One reporter reacts to JKR's revelations

sistermagpie sistermagpie at earthlink.net
Thu Nov 8 21:38:59 UTC 2007


churchmouse:
 First Dumbledore
> coming out of the closet, really being thrown out by the author,
> changes the story substantially, Dumbledore is the HEAD MASTER,of a
> school, and he takes particular interest in Harry.  The Greeks 
thought
> the most ideal love was between a teacher and his student, women 
were
> just for procreation.  Well, guess what I am not an accent Greek 
and I
> am not amused.  If anyone has noticed the Greek civilization ended
> badly. 

Magpie:
I'm sorry, are you suggesting that because she said she always 
thought he was gay that that has something to do with his particular 
interest in Harry? He's particularly interested in Harry because 
he's The Chosen One and The Boy Who Lived. And she said she thought 
he was gay, not that he was ancient Greek. (And I wouldn't be too 
snotty about their civilization.) She's not the one who suggested 
he's perving on the underaged boy. 


churchmouse:
However, as a fan I feel
> betrayed because she started the series to get YOUNG children,to 
read,
> especially boys.  Even the choice bothers me; I could have seen
> Gildaroy Lockheart as gay even Hoarse Slug horn But Dumbledore, 
What
> purpose did that serve?  

Magpie:
She said he was infatuated with Grindelwald. That's the only thing 
it really affected. It didn't seem to have a purpose other than this 
is the way Dumbledore's character was in her head. There's no 
purpose in Myrtle being a lech but that's the way she is.

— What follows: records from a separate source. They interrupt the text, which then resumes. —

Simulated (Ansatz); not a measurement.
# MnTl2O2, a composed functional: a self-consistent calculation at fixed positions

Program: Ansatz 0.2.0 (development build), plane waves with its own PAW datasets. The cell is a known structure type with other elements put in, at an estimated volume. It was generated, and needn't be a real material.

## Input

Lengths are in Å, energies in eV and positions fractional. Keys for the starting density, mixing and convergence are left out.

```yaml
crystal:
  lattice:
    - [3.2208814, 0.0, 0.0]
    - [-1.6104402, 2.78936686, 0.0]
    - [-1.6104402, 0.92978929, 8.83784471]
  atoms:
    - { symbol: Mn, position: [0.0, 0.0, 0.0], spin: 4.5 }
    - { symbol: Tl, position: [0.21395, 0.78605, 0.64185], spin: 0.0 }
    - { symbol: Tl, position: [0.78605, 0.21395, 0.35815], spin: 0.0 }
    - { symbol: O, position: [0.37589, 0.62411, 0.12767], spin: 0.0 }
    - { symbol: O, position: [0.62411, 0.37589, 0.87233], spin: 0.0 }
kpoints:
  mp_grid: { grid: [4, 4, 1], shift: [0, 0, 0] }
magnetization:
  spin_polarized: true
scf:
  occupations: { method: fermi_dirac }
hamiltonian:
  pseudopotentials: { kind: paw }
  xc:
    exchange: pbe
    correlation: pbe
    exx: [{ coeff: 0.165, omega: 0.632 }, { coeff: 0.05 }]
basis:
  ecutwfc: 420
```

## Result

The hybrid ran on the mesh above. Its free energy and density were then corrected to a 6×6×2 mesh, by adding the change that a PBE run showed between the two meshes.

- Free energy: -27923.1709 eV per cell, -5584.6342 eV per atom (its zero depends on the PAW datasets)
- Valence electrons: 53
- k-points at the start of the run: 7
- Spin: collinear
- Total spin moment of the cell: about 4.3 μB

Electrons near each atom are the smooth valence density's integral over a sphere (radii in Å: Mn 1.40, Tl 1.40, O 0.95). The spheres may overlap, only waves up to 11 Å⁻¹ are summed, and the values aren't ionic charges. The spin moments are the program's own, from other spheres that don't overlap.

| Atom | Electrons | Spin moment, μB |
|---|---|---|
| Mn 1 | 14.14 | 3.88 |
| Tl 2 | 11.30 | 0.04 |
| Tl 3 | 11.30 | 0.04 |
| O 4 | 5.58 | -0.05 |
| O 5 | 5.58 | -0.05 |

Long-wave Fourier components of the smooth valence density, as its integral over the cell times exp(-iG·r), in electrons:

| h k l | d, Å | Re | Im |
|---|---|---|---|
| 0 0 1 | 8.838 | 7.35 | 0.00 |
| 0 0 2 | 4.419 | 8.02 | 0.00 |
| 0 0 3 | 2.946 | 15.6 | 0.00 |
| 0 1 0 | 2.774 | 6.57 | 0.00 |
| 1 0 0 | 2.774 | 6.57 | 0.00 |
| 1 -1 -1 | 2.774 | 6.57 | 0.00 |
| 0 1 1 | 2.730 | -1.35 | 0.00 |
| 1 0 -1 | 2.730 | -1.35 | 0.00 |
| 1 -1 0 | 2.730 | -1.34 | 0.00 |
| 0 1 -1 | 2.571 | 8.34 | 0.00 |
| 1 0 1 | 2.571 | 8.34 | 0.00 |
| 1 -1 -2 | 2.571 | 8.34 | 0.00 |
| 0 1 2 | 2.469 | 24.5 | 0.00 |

Do I want to know why you'd be okay with Slughorn or Lockhart being 
gay somehow more than Dumbledore? Why are those the two "you could 
see" but there's a problem with Dumbledore? Because Lockhart's a 
vain pompous guy obsessed with appearance and Slughorn's a prissy 
glutton? Why is there more of a problem with Dumbledore? He doesn't 
seem any less believable than those two to me.

churchmouse:
The editor was right the story was better
> without all of this, 

Magpie:
Luckily the story itself is still without all this. Though I 
personally don't think knowing that Dumbledore was in love with 
Grindelwald would make the story any worse. It would just slightly 
change our understanding of his motivations there. And contrast him 
to Snape in that remember Dumbledore chose his ideals over the man 
he loved.

churchmouse:
Universal is spending about a billion dollars to
> build Hogwarts and Hogmead village, they have a court case, it is 
not
> family entertainment anymore.  

Magpie:
Well, not some families anyway. Many families would have no more 
problem with it than they did before. The books remain exactly the 
same as they always were, after all. It's not like homosexuality and 
families can't exist together. Gay people have families.

churchmouse:
I wonder how WB is going to handle this
> in the movies, carefully I hope.  It just goes on and on, a few
> careless words and whatever good she did with the series 
destroyed.  I
> am so pissed.  Thanks, Constant

Magpie:
I don't see why WB has to handle anything carefully at all. They're 
not filming her interview comments, they're filming the books, in 
which there is no homosexuality at all that we see anywhere. They 
don't have to deal with this any more than they deal with Neville 
marrying Hannah Abbot or better yet any more than they have to deal 
with the death of Arthur Weasley--it didn't make it into the books.

But if she's destroyed whatever good she did with the series with a 
few careless words, the series must not have been much good.